(Reuters) - Following a week of racially charged protests in Baltimore, U.S. President Barack Obama on Monday said obstacles facing minority men from birth put them in a position of having “the odds stacked against them.”
Obama said black and Latino men feel that disadvantage, and he credited their sense of frustration about their lives and opportunities for the intensity of recent protests around the country.
He spoke at Lehman College in the Bronx to announce the launch of My Brother’s Keeper Alliance, a nonprofit organization that is a spinoff of a White House initiative to increase opportunities for young minority men.
“That sense of unfairness, powerlessness, people not hearing their voices, that’s helped fuel some of the protests that we’ve seen in places like Baltimore, Ferguson and right here in New York,” Obama said, referring to demonstrations that followed the deaths of unarmed black men after interactions with police.

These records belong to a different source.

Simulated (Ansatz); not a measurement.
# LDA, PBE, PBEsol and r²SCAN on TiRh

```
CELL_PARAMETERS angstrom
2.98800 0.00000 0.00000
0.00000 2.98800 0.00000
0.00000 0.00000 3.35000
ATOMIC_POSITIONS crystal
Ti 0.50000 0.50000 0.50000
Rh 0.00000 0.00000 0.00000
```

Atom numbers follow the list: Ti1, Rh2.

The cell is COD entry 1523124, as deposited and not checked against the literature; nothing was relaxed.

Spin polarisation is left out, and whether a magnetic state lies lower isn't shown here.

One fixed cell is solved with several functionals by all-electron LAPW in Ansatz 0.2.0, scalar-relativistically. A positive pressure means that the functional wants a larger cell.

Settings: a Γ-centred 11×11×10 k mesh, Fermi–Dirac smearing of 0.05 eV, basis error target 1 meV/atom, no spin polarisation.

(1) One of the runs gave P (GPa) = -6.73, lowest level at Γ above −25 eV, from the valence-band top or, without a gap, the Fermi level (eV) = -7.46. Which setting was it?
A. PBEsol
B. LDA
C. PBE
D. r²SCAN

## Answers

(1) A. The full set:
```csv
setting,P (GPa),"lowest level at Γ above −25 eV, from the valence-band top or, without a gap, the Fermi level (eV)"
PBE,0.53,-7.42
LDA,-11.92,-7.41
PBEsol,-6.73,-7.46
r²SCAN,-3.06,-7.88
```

Obama said he would continue to work on the issue after his presidency, a possible foreshadowing of his future involvement with My Brother’s Keeper Alliance.
“We see ourselves in these young men,” Obama said of himself and the leaders of My Brother’s Keeper Alliance.
The nonprofit, to be headed by Joe Echevarria, former chief executive of consultancy Deloitte, will develop guidance for companies to increase access to jobs for racial minorities.
Companies including American Express Co, Pepsi Co and News Corp have committed a combined total of $80 million in money and in-kind donations to My Brother’s Keeper Alliance.
Rules around fundraising for My Brother’s Keeper Alliance while Obama is still in office are likely to be scrutinized. Questions have been raised about the influence donors to the Clinton Foundation wielded while Hillary Clinton was Secretary of State.
White House spokesman Josh Earnest said My Brother’s Keeper Alliance will be responsible for determining its own fundraising policies.